In 1906, the South African newspaper Indian Opinion held a competition to define the growing resistance against British rule. Gandhi famously adapted one of the entries – “satyagraha” – to define his vision of social change. We often think about acceptance as a passive act and RADICAL acceptance even more so. But Gandhi never liked the terms “passive resistance” or even “non-violent resistance.” In fact, satyagraha means “insistence on truth.” So, radical acceptance isn’t about change. It is foremost about truth. And yet, magically, it is through accepting truth that we change.
I’ve spent the last three years immersed in the personal change process while I worked to get my MS in Leadership. It was an unbelievable, hard, enriching, enjoyable and detestable process…if that make sense – and I would not give it up for the world. Radical Acceptance. I get it and I agree with it! 🙂 I fear not being seen as a capable person, so I continue to load up on responsibilities to the point of overload and feel bad in most cases for giving tasks to someone else. I fear being viewed as selfish or lazy, so I rarely ask for help with those responsibilities and feel bad when I am overloaded and lash out at others, or have to have help because I become ill from the stress So in practicing radical acceptance, I accept that I have negative self-thoughts when I assign tasks to others. I accept that I have negative feelings when I lose my temper with family and friends during stress-filled times. I believe I have begun radical acceptance practices in my life and am experiencing some of the effects of peace and change. I’m moving past those debilitating thoughts that are internally based – not externally uttered. I accept that my feelings are based upon my desire to be capable and strong in the eyes of others and that radically, those feelings are not a basis for living life. Therefore by radical acceptance of these truths, my ego is able to by-pass its own innate resistance and move toward positive change. Insightful! Thanks for sharing.
Well said, Diva. It’s so true. We are constantly exposed to opportunities for growth, but the ones that stick are the ones that we are ready to accept. How could it be otherwise?

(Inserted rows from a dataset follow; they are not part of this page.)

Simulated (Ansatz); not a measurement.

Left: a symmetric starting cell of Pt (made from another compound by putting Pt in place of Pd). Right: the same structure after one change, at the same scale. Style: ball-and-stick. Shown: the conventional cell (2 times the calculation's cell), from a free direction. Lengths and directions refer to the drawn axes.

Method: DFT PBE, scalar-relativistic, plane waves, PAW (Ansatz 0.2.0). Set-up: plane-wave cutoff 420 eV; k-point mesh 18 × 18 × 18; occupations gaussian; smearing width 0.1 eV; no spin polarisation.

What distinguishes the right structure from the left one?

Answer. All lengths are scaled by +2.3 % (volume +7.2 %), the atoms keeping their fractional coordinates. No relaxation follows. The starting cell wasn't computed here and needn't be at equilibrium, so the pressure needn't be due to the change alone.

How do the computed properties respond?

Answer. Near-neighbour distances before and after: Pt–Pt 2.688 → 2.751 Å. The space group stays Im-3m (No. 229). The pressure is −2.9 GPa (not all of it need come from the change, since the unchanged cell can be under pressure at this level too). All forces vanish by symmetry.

There is a Japanese word that captures the dynamic tension created by
acceptance and the desire for change -arugamama. Arugamama is a state
of unconditional acceptance of yourself and your life as they are at
this moment, but with the simultaneous intention to act in positive
ways to create change. As one Buddhist teacher humorously put it, “You
are perfect as you are…and you could use some improvement!”
Beginning with this energized self-acceptance is the ultimate “start
where you are” stance. Always complete. Never finished.